Consider the processes where $\left\{ \left| P \right\rangle ,\left| \bar{P} \right\rangle \right\}$ decay to final states $\left\{ \left| f \right\rangle ,\left| \bar{f} \right\rangle \right\}$ , where the barred and the unbarred kets of each set are CP conjugates of one another.

The probability of $\left| P \right\rangle$ decaying to $\left| f \right\rangle$ is given by,

${{\wp }_{P\to f}}\left( t \right)={{\left| \left\langle f | P\left( t \right) \right\rangle \right|}^{2}}={{\left| {{g}_{+}}\left( t \right){{A}_{f}}-\frac{q}{p}{{g}_{-}}\left( t \right){{{\bar{A}}}_{f}} \right|}^{2}}$ ,

and that of its CP conjugate process by,

${{\wp }_{\bar{P}\to \bar{f}}}\left( t \right)={{\left| \left\langle {\bar{f}} | \bar{P}\left( t \right) \right\rangle \right|}^{2}}={{\left| {{g}_{+}}\left( t \right){{{\bar{A}}}_{{\bar{f}}}}-\frac{p}{q}{{g}_{-}}\left( t \right){{A}_{{\bar{f}}}} \right|}^{2}}$

where,
${{A}_{f}}=\left\langle f \| P \right\rangle$ ${{{\bar{A}}}_{f}}=\left\langle f \| {\bar{P}} \right\rangle$ ${{A}_{{\bar{f}}}}=\left\langle {\bar{f}} \| P \right\rangle$ ${{{\bar{A}}}_{{\bar{f}}}}=\left\langle {\bar{f}} \| {\bar{P}} \right\rangle$

If there is no CP violation due to mixing, then $\left| \frac{q}{p} \right|=1$ .

Now, the above two probabilities are unequal if,

$\left| \frac{{{{\bar{A}}}_{{\bar{f}}}}}{{{A}_{f}}} \right|\ne 1$ and $\left| \frac{{{A}_{{\bar{f}}}}}{{{{\bar{A}}}_{f}}} \right|\ne 1$ (10)

.

Hence, the decay becomes a CP violating process as the probability of a decay and that of its CP conjugate process are not equal.

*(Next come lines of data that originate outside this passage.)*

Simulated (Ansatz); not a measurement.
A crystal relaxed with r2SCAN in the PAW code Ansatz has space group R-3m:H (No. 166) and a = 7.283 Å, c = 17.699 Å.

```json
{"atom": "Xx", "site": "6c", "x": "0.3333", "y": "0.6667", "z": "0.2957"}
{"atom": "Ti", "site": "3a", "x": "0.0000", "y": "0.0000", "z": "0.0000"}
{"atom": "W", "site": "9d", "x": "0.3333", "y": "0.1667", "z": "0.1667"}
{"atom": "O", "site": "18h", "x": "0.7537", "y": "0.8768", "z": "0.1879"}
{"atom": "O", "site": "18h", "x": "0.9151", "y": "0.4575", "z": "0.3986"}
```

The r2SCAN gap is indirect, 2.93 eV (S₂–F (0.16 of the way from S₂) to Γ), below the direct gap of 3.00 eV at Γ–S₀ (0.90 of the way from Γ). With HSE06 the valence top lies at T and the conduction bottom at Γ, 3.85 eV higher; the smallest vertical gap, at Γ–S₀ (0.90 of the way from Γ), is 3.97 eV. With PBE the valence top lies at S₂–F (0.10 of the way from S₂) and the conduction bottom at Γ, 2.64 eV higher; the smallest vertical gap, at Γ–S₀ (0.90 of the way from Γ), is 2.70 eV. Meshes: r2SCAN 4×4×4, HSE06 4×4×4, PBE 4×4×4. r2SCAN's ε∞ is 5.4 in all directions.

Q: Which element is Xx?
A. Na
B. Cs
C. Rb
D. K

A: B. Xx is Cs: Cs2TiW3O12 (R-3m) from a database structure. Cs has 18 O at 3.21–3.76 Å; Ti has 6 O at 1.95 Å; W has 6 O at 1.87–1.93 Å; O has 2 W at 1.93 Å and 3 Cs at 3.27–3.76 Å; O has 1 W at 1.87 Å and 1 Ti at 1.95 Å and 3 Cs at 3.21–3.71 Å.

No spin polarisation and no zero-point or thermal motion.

CP violation through mixing only

The probability (as a function of time) of observing $\left| {\bar{P}} \right\rangle$ starting from $\left| P \right\rangle$ is given by,

${{\wp }_{P\to \bar{P}}}\left( t \right)={{\left| \left\langle {\bar{P}} | P\left( t \right) \right\rangle \right|}^{2}}={{\left| \frac{q}{p}{{g}_{-}}\left( t \right) \right|}^{2}}$ ,

and that of its CP conjugate process by,

${{\wp }_{\bar{P}\to P}}\left( t \right)={{\left| \left\langle P | \bar{P}\left( t \right) \right\rangle \right|}^{2}}={{\left| \frac{p}{q}{{g}_{-}}\left( t \right) \right|}^{2}}$ .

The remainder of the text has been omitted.